Throughout our history, we have lost a great number of Jews who severed their ties to our heritage and community through apostasy or just walking away. These losses were painful and tragic, yet for all of the terrible consequences, those who abandoned us had a certain integrity about their actions. They did not claim that their rejection of practice and faith constituted another kind of Judaism or that they were entitled to redefine what it means to be a Jew. There were exceptions – after all, there were Jewish Bundists - but they scarcely changed the powerful pattern of Judaic abandonment meaning a severance of Jewish identity. There was an understanding between those who assimilated entirely and those who remained that the former were no longer part of the Jewish nation.
The American Jewish experience has been different, although not entirely. Millions of Americans who were born Jewish have been lost through intermarriage, apostasy or rejection of Jewish identity. This is why our population has declined steadily, despite waves of immigration beginning with Holocaust survivors and then from Israel and the Soviet Union.
A great number of Jews who are in a stage of advanced assimilation are now included in our numbers, notwithstanding their nearly total Judaic abandonment and escalating doubts about the status of many of them as Jews. Our demographers include them in our statistics.

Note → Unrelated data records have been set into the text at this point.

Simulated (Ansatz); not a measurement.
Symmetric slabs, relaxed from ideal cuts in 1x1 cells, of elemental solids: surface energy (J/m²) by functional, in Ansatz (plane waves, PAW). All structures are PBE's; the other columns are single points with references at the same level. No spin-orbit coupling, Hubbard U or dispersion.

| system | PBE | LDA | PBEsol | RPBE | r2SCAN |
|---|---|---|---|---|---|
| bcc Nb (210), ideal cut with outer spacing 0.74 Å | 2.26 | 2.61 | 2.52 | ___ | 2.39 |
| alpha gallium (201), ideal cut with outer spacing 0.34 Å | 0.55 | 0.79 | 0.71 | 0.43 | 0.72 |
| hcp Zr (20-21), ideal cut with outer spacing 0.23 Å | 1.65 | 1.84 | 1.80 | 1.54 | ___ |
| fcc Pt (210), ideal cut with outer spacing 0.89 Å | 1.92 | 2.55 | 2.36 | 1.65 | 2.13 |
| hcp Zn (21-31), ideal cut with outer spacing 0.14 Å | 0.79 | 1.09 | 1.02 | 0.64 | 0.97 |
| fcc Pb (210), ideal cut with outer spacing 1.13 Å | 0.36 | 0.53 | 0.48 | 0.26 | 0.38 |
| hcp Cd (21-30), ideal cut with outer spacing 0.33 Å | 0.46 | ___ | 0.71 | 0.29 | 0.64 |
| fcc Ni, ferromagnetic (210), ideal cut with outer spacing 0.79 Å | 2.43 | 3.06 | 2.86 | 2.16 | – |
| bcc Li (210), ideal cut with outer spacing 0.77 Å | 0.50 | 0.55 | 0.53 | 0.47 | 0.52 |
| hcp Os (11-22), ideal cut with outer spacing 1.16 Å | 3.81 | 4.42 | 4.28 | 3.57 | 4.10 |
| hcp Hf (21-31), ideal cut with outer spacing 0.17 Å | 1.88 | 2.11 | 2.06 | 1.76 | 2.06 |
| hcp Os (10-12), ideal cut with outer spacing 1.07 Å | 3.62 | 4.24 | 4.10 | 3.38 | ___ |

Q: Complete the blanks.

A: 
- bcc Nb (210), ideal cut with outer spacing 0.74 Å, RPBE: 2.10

There is more at work than counting as Jews people who say that they are not and, in any case, may not be Jewish if conventional measures of identity were used. As we have come to realize the severity of our demographic crisis, there have been frenzied efforts to retain all whom we somehow can claim as Jewish. Put otherwise, we are in the de facto situation of what can be termed anything goes Judaism, the attitude being that whatever attracts Jews is acceptable for that reason alone. At one level, this seems like a legitimate stratagem. If old fashioned religion doesn’t work, let us experiment, let us focus more on activities that may bear scant resemblance to what Jewish life is about so long as they serve as magnets for some who say that they are Jewish.
The problem is that desperate people – and that’s what we are – do desperate and foolish things and accept that which is tarnished because they can think of no other options. We have entered a world where anything goes, a world where the tallis is one form of Jewish expression and a t-shirt emblazoned with a vulgarity along with “Jew” is another form.
Added to the inherent repulsiveness of the notion, anything goes Judaism is a dynamic force. What is accepted today will change, although for sure not in the direction of greater spirituality and fidelity to tradition. Mirroring trends in the larger society, especially among the young who are most open to new trends, there is a growing appetite to embrace what is outrageous and vulgar and to label it as Jewish. If popular culture is trashy and exhibitionist, Jewish activity should be trashy and exhibitionist.
Time Out New York recently detailed the scene, including details that cannot be printed here. In addition to the t-shirts, we learned about the party with “half-naked go-go boys in Hasidic style side curls” and the performer who “is talking about doing crack with a whore and yet he’s also talking about his grandmother’s matzo-ball soup.” There is also the Jewish girl who belts out “born-again tunes in full Nashville drag and trying to convince the Jews in the audience to accept Jesus as their Lord and Savior.” We are told that this is her way of combating anti-Semitism.
The Forward which hones in on outrageous, even freakish, Jewish behavior, reported a few weeks ago on the “Rabbi” who engaged in kiruv or outreach to drag queens during his brief stint at a Key West synagogue. In more conventional circles, Shmuly Boteach and Ruth Westheimer, two talented people, have shown that exhibitionism sells, that it draws crowds and not merely at the most far out extreme of Jewish life. Modern Orthodox synagogues have engaged Dr. Westheimer to perform and not because her view of sex is compatible with religious Jewish law but because she is an attraction.
Conventional kiruv and Jewish programming cannot hold a candle to sensationalism that comes with a Jewish label. A class on traditional texts aimed at those with limited Judaic knowledge is likely to draw a relatively small crowd that is apt to get smaller as the weeks go by. Bring in a comedian who tells dirty jokes with a Jewish accent or motif and the place will be swinging.
What is at work is a sort of Gresham’s Law, as what is bogus or vulgar drives out what is legitimate. Crowds cannot elevate that which is counterfeit, even if there are those who accept it as legal tender. Vulgarity remains just that.
Anything goes Judaism debases us and it does not work. It’s superficial and tawdry and what is superficial and tawdry today will fade, as will the Jewish identity of those who embraced it. Moving away from tradition and not toward it can never strengthen Judaism. The fact that the media eat up what is sensationalist and this creates a buzz cannot impart strength to that which is destined for a short life-span. I write in this vein although I acknowledge that a small number will somehow draw closer to our heritage through activities that are vulgar and inappropriate. (cf. Maimonides, Yesodei Hatorah, V,9)
There isn’t a chance that what we are witnessing will change for the better any time soon. Our world revels in vulgarity and exhibitionism and, as in so much else, we Jews are influenced by what is happening around us. But if we cannot impede the debilitating progress of anything goes Judaism, we at least ought to have the sense and courage to say that vulgarity isn’t Judaism, no matter what the label and no matter how popular what is outrageous seems to be. To be vulgar is not to be Jewish. We are enjoined to be a sanctified people. This is our heritage and this is our only means for survival.